19 October 2008

stop punching those keys, jack

There's a nice profile of the poet Gary Snyder in this week's Nueva Jorker (20 Oct). I don't have a huge affection for those who came to be known as the Beats, although I like some of it. I always put off reading Gary Snyder because of guilt by association. The profile points out that he himself was somewhat upset about this association, and annoyed at Kerouac (although annoyed in the ever so precise and peaceful way that someone who studied Zen can be annoyed), and in reality there wasn't a whole hell of a lot that they had in common other than some days of friendship spent together, and a notorious day of climbing a hill which Kerouac wrote about, only thinly disguising Snyder.

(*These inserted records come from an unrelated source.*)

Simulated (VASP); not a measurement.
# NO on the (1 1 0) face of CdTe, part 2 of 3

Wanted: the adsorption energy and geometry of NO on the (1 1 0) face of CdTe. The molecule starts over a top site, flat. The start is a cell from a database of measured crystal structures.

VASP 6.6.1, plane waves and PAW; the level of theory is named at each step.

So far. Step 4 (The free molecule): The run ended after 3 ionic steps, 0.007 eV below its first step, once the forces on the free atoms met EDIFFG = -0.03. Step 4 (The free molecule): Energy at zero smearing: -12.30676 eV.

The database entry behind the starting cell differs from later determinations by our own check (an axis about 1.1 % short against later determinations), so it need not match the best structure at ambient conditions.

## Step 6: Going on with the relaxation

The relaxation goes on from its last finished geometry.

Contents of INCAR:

I've always mistrusted the accuracy of labels on literary movements that are invented after the fact for our convenience (or, for example, the comically short-sighted way Pound came up with the name Modernism). Sartre and Camus as existentialists, for example. They were different enough to have a fued and break off their friendship, so there may have been a trend or some similarities, but to group them together is just laziness. 

So I'm looking forward to reading some Snyder. I have an intuition that he may be similar to A. R. Ammons, although I have serious doubts whether anyone can outverse Ammons, one of the most pleasurable poets I've ever read. We shall see.